Such an evolution is currently underway again. Its pinnacle is the digital business, an agile enterprise that conducts transactions more efficiently and effectively than ever before. They do so by being cloud-native companies, adopting open platforms as well as fluid development methodologies often referred to as DevOps.
But in this digital evolution, cybersecurity has been slow to adapt. In 2017, the Word Economic Forum rated cybersecurity as one of the top risks facing the world today. Our recent Executive Guide to the NTT Security 2018 Global Threat Intelligence Report shows how extensive this risk is. It highlights that although finance was the most attacked sector over 2017, technology achieved the unenviable kudos of achieving a 25% increase in attacks, globally.
Traditional security is a reactive force, applied after other processes. There are several reasons for this, not the least because cybersecurity is often treated as a grudge purchase . It makes do with budgetary scraps after other requirements have been met. But such an approach is incompatible with the new business evolution and demands a new approach: the DevSecOps way . DevSecOps seeks to use the lessons already applied to the development process and apply them to the implementation of security.
DevOps speaks of continuous integration, continuous development. It attempts to create more flexibility in an organisation’s environment, enabling teams to make changes and test innovations without disrupting the larger company ecosystem. The door, in turn, is opened for incremental improvements and low-risk-high-reward experiments. By integrating cybersecurity with the continuous integration and continuous deployment pipelines, the security team is able to participate in rapid feedback loops to detect and resolve problems before they become a production issue. This reduces remediation cost and improves software quality. In a DevOps environment, projects aren’t scoped for months with gargantuan budgets. They operate over weeks, proving their muster before gaining more resources.
The entire business has to embrace this new agility. Traditional structures don’t have the flexibility to bend with the needs of an agile business. Priorities in the agile world are all systematically included and scaled. Instead of first building walls, then a roof, then windows and doors, everything is done at once, then scaled and improved.
But if security is left waiting in the wings instead of participating, it creates big problems. Traditional security is impeding agile companies, bogging down project and process development, even derailing them completely. The old way of shoehorning security into completed projects simply does not work anymore. Security needs to be there every step of the way, hence DevSecOps and the larger vision of cybersecurity agility.
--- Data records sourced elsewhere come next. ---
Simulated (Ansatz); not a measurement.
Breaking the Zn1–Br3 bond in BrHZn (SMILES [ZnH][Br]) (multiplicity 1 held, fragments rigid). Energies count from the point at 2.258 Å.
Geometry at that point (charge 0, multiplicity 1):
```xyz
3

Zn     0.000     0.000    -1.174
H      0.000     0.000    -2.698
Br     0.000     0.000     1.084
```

The good news is that a business doesn’t need to be radically, digitally mature in order to become agile. This is something that can be introduced early, even helping forge a truly digital and agile future.
But there’s a catch: cyberagility isn’t a service that one can buy. It doesn’t arrive in a box, or application. The reason why cyberagility can promote overall flexibility and pragmatism is that it requires a mindset change across the entire organisation.
From a DevOps perspective, organisations have to realise that if security is left out of culture, there are only two outcomes: either security is going to slow down development cycles and release, or deployment will happen without security oversight, and therefore increase risk. Both scenarios are an open invitation for business disruption leading to security breaches, reputational damage, business process/product failure, or regulatory fines.
The traditional paradigm of cybersecurity as a grudge purchase has to make way for security as a strategic imperative. Think about it this way: if a food processing plant only tested its final products for contamination, instead of enforcing a hygiene culture all along the assembly line, it’s going to lose more products, have little control over any contamination in its processes, and even risk poisoning its customers. So food safety is a crucial, business strategy level element.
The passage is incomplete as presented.